I did another quick test with the other case, a 104x9U system with 3x TipTop Zeus Studiobus PSUs (and the official Cincon brick). The case is filled with mostly Mutable modules. In general all modules I have in there, I totally trust in terms of circuit design. There’s one module whch I know sometimes to leak into the ground bus (it’s a very low volume tone that comes from the circuit). I’m using a WMD performance mixer as the end-of-chain mixer.
The TipTop PSU is a hybrid design, with a switching brick and a linear regulation stage on the busboards. The busboard is a “daisy-chain” type. The test was more or less like with the other case: use an oscillator to determine the amplification, then see how much noise I get with no sound coming out of the mixer (i.e. master volume stays up, but the channels are all muted). With the oscillator playing at -12Db, the noise floor was at about -80Db, which interestingly was only a 10Db improvement when compared to the Meanwell (which was at -70Db with the raw VCO playing at -12Db) in the other case. Still, to the ear it’s a pretty big difference since the noise is more like white noise (while the Meanwell has some spikes in the spectrum, which makes it easier to hear it) and hence is pretty much inaudible also when getting louder in a multi-track recording situation. I was actually expecting it to be better than that, but one also has to take into account that it’s a much bigger system.


#49

Not quite.

There are switching supplies on the bus boards also, which are followed by linear regulators. The tipoff that you are dealing with a switching supply of some kind inside the case is that you have a single DC voltage coming from an AC adapter: you have to generate a -12V rail from that somehow. Some supplies (like Tip Top uZeus) use a linear regulator only on the +12V rail and use a switcher to get the -12V rail.


#50

Not sure I understand what you are trying to say with this sentence:

Apart from that, there’s all sorts of power supply designs and by no means I was trying to make a complete list of them.

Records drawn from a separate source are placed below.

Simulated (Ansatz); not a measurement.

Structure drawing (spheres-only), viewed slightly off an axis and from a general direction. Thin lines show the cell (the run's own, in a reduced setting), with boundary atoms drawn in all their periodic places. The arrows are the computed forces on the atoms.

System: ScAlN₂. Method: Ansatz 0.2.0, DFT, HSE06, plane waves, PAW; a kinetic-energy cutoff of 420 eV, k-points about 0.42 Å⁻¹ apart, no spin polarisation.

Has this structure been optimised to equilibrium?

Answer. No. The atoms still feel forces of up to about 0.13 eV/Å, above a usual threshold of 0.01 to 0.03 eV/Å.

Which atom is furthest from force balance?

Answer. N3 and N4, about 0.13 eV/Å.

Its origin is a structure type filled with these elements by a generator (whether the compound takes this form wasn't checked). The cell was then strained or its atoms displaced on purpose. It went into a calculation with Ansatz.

Btw. I did inspect the Erica Synth PSU we were discussing above a bit closer (well the photo on their online shop). There’s a small SMD component on the lower and upper part of the PCB close to the Meanwell box which looks like a regulator. So maybe they have added an additional filtering stage there to smooth things out.
Maybe that’s what you are saying?

The PSU I have is not the uZeus, but this one, just to avoid confusion: http://www.tiptopaudio.com/zeussb.php
As far as I know the regulation stage on the busboards is linear.
The external brick is a 15V DC not an AC one.


#51

Yes, I only referenced the uZeus as an illustration of an alternate design.

The board you have must have at least one switching supply on board or you would have no way to generate a -12V rail from a +15V DC input. But the Zeus boards have always had switchers for both rails AFAIK.

If you have a single DC voltage in the 15V range going into your case, you must have some kind of switching supply inside the case. If you’re not sure why this is true, I suggest you reconsider offering technical advice on this topic–and I mean this in all sincerity. :slight_smile:


#52

Yes absolutely. As I said, there’s not one design that you find everywhere, all PSUs seem to be different and calling something linear or not is often a generalisation. I guess you can either use a switcher to derive the -15V from the 15V coming from the Cincon, or you first regulate down to -12V (for example with a linear regulator) or you use an inverting switcher to get the -12V from the 12V. Do you know how TipTop solved it here? I didn’t really investigate that.


#53

Looking for opinions on a power issue with my monorocket case power. I’m pretty sure I’ve maxed it out I’m at about 1.2 amps on the + rail and according to another forum the original V1 revA power supply was rated at 1A on the + rail. So I’m left at a bit of a crossroads. Do I sell the Monorocket with the original power supply intact, and replace with a case that can support my needs (looking to go up to 2A at least just to be safe) or do I replace the power supply in the monorocket with something else. Row Power, Studio Zeus, etc? I’ve also been looking at the Trogotronic supplies as a low cost high power way, does anyone have exp with those?

Anyway looking for general thoughts on what someone else might do in my situation.


#54

question:
i’m upgrading from uzeus to row power 40 and i was hoping to just unplug my bus cables from one and plug them into the other. when i unplugged from uzeus i noticed these double-header cables, and it doesn’t look like they’ll be compatible with row power 40:

do both of these headers need to be plugged in (in which case i can’t use them)? what is the purpose of this design?


#55

is there any labelling on the uzeus that might be helpful? certainly doubling the headers can’t double the number of conductors on the ribbon cable…


#56

the back of the board is pretty vague. i had to leave for work so i’m no longer with the system, but if i remember correctly both headers were the same, but facing opposite directions.


#57

update: it looks like people on the other forum “chopped off” one of the headers without issue, but they’re pretty light on details

does anyone here have experience with this? or have an idea why this would work/be stable?


#58

I did this for my row40. I just cut off the end connector and plugged in as usual. So far no problems at all :smiley:


#59

you cut the one on the end? the manual has conflicting info:
in this example of daisy chaining the end connector is used:

but in this example of adding a third bus board it looks like the inner connector is used:

maybe i’m overthinking this? i just don’t want to fry anything!


#60

(imo this should work bc the connector itself is just allowing pins to touch the wire in the ribbon cable. since one header already covers every conductor on the cables, my hunch is that the second header is like any other header on the cable, so using it or not should make no difference. I’m not an expert by any means though)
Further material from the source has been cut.